Best Way to Fight Homelessness – Housing Vouchers

To determine the most effective method, HUD conducted a large, three-year study of the results when one of the four types of intervention was used.

WASHINGTON – October 27, 2016 – There are a number of ways to address homelessness if a family with children seeks emergency shelter. To determine the most effective method, the U.S. Department of Housing and Urban Development (HUD) conducted a large, three-year study of the results when one of the four types of intervention was used.

HUD says it found that a long-term subsidy, typically a Housing Choice Voucher, led to better outcomes for reducing family homelessness and improving family well-being.

In HUD's Family Options Study: Three-year Impacts of Housing and Services Interventions for Homeless Families, 2,200 families were tracked over three years and randomly assigned to one of four interventions. HUD says the families offered a long-term subsidy had significant reductions in subsequent homelessness, adult psychological distress, intimate partner violence and food insecurity.

"The evidence from this study indicates that having access to deep long-term housing subsidies produces substantial benefits for families," says Kathy O'Regan, HUD's assistant secretary of policy development and research. "While we continue to seek more housing subsidies to help families experiencing homelessness, we must also recognize that rapid rehousing is proving to be the most cost-effective tool that we have available within the crisis response system."

After spending at least seven days in an emergency shelter, families participating in the study were randomly assigned one of four interventions:

  • Long-term housing subsidy, usually a Housing Choice Voucher, that often included help finding a place to live but no other support services.
  • Community-based rapid re-housing provided temporary rental assistance, potentially renewable for up to 18 months, paired with limited, housing-focused services to help families find and rent conventional, private-market housing.
  • Project-based transitional housing provided temporary housing for up to 24 months in agency-controlled buildings or apartments, along with "intensive" support services.
  • Usual care was defined as any housing or services that a family accesses in the absence of immediate referral to the other interventions. Typically, it includes at least some additional stay in the emergency shelter.

HUD measured outcomes for families in five key areas: housing stability, family preservation, adult well-being, child well-being and self-sufficiency; and then compared the outcomes of families assigned to each of the four interventions.
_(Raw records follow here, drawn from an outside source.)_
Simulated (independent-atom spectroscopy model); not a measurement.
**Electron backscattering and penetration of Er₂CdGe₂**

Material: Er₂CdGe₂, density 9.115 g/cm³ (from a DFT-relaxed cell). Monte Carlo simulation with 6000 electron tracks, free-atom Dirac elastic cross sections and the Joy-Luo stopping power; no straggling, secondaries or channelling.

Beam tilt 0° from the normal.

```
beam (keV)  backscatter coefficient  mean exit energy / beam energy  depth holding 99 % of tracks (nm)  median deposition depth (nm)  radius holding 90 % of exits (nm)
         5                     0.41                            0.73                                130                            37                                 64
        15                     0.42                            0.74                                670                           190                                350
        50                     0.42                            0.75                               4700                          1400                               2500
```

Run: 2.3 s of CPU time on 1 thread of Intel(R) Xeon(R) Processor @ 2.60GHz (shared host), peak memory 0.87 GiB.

Major findings: 37 months later

  • Families offered a long-term subsidy had significantly less homelessness and housing instability than families offered any of the other interventions.
  • Families offered a long-term subsidy continued to demonstrate significantly improved non-housing outcomes compared to families offered usual care, including adult well-being (reductions in psychological distress, intimate partner violence), child well-being (reductions in school mobility, behavior problems and sleep problems, and more pro-social behavior), increased food security and decreased economic stress.
  • Families randomly assigned to community-based rapid re-housing experienced similar outcomes to those families who were assigned to usual care, achieving no statistically significant reductions in subsequent emergency shelter use or housing mobility, but at significantly less cost than usual care.
  • Families randomly assigned to project-based transitional housing with intensive support services had reductions in emergency shelter use relative to families assigned to usual care but achieved no better non-housing outcomes.
  • Families offered a subsidy or community-based rapid re-housing spent significantly less time in transitional housing than families assigned to usual care.

 Costs of each program

  • Families assigned to usual care used roughly $41,000 in housing and services over the full 37-month period of study.
  • Families assigned to the community-based rapid re-housing intervention incurred the lowest costs, using $4,000 less in housing and services than families assigned to usual care.
  • Providing priorit·y access to housing subsidies cost nearly $4,000 more over the three-year study period than families assigned to usual care.
  • Costs of the housing and services provided to families assigned to project-based transitional housing exceeded the costs for families assigned to community-based rapid re-housing or usual care, but they were slightly cheaper than the costs incurred by families offered a subsidy.
  • Emergency shelter programs had the highest average per-family monthly costs of approximately $4,800, compared to transitional housing at $2,700/month, a voucher at $1,172/month, and rapid re-housing at $880/month.
  • The study has led HUD to encourage local communities to review, and likely reduce, the number of transitional housing beds they support. HUD says the findings will continue to guide the Department's effort to press state and local planners to target their limited resources to those strategies that demonstrate the best outcomes for families and their children.